A graffiti master invokes groundbreaking West Los Angeles iconography

by Kyle Raymond Fitzpatrick

One of the finest moments of the “Beyond The Streets” exhibition is a tagged seating area at the end of the show. Featuring concrete, circular park seats, paint-covered walls along with alien turrets scattered around, it’s a writer’s paradise that brings the show back to its West Coast street art roots. It serves as a reminder (or introduction) to the casual, quick, and illegal joy scribbling on a public surface.

In partnership with Beyond The Streets, adidas Skateboarding recreated the iconic Venice Pavilion, a former West Los Angeles recreation area built in the 1960s that became the home to skaters, artists, and locals alike. The venue was eventually torn down in the early 2000s after falling into ruins, but remains—even in memory—a cultural hub that helped shape what we now know to be street art and skate culture. Los Angeles artist RISK was tapped not only to recreate the work he made at the original pavilion in the late 1980s, but also to explore what the Pavilion—and graffiti in general—means today.

To better understand how RISK approached bringing this site back to life, we spoke with the artist about his process. Further, we talked with Cullen Poythress of adidas Action Sports to understand the motivation for the brand’s involvement.

What appealed to you in taking on the Pavilion at “Beyond The Streets” for a canvas? How is it different and or similar to other surfaces you’ve covered?

RISK: The Venice Pavilion was so important to West Coast graffiti that I wanted to make sure the OG writers were there for the recreation and painted the installation in the same spirit.

It is nothing like my current work and doesn’t even reflect my work from the last 10 to 15 years, but the Pavilion was where I spent the first decade years of my graffiti career, so I recreated a piece that I did 30 years ago. The original piece was done one night with scrap cans I got from earlier that day. Back then, graffiti was very illegal in the Pavilion so we would go to the local train tracks during the day and paint the trackside off the beaten path, and paint the Pavilion at night.

Painting—or bombing, to be more accurate—was something I was very familiar with in those days. We used whatever we had and covered as much space as possible. I was the first to do top to bottoms at the Pavilion and at many of the places and things I painted. It was my drive to paint bigger, and better on anything and everything.

How do you see the final product fit into your practice, at large?

RISK: I recreated a piece that I did 30 years ago, so it was like painting in reverse. The original piece was done before I had honed my painting skills so when recreating the piece, I had to literally tune out and paint with a loose random chaotic stroke, almost as if I was a drunk kid. This piece felt more like an art school assignment rather than an actual piece. It was more difficult to achieve than expected, but it was incredibly satisfying to take the trip down memory lane.

What was your process—and, as obvious as it sounds, motivation—for bringing this location back to life?

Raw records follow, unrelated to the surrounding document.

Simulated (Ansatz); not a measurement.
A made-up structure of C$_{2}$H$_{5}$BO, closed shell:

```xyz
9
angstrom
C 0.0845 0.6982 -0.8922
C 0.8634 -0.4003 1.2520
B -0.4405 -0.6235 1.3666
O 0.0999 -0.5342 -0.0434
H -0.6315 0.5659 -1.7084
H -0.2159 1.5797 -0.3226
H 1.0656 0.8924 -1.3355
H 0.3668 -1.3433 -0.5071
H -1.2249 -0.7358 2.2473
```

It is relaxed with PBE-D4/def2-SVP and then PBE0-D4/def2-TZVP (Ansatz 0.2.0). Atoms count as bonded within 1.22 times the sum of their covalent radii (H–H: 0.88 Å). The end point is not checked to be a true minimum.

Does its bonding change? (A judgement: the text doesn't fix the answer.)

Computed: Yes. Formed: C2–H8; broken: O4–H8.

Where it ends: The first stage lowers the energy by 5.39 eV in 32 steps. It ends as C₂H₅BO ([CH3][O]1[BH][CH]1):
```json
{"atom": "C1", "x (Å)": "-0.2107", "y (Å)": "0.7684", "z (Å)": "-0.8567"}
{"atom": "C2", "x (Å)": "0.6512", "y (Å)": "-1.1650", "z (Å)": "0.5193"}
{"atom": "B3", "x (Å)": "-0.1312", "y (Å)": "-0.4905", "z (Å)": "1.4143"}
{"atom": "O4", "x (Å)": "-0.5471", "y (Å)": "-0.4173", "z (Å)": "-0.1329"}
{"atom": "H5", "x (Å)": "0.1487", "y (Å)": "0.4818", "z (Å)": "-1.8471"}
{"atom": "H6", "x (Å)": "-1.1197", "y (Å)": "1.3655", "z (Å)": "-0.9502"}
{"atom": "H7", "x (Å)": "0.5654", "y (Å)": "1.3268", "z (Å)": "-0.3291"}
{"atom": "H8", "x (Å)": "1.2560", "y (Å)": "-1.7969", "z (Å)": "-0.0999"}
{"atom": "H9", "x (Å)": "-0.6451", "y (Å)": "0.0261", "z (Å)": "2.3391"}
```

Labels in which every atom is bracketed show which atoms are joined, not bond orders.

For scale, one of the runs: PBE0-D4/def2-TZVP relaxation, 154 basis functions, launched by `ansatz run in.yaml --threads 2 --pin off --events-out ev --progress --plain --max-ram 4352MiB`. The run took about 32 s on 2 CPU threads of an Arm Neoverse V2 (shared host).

Cullen Poythress: The Venice Pavilion was the crossroads of so many important subcultures that existed in Southern California during the ’70s, ’80s, and ’90s. Historically, Venice is important not only for being the primary birthplace of street-style skateboarding but also because it was the common meeting point for so many different groups who collided there. Everyone influenced each other and coexisted in a way that had a major impact on the global skateboarding, surfing, art, music, and graffiti movements at the time. It was the local hang out spot for skaters, surfers, graffiti writers, artists, musicians, gangsters, punks, breakers, metalheads, and so many others.

What was it like working with RISK? What was the development process of envisioning a new Pavilion?

CP: RISK is one of the most prominent names in Los Angeles graffiti, making him the perfect partner to help adidas Skateboarding curate the reconstruction of the Pavilion. From the beginning, staying as true and authentic to every detail of the original site was a high priority for us. RISK and “Beyond The Streets” curator Roger Gastman played a huge role in helping us build out all of the true-to-size architectural elements and recruiting some of the OG writers from Venice to come and paint the installation. Having them painting the Pavilion together for the opening was something special to witness. We’re really proud of the Venice Pavilion installation and hope it pays the proper homage to this special and unique relic of the past.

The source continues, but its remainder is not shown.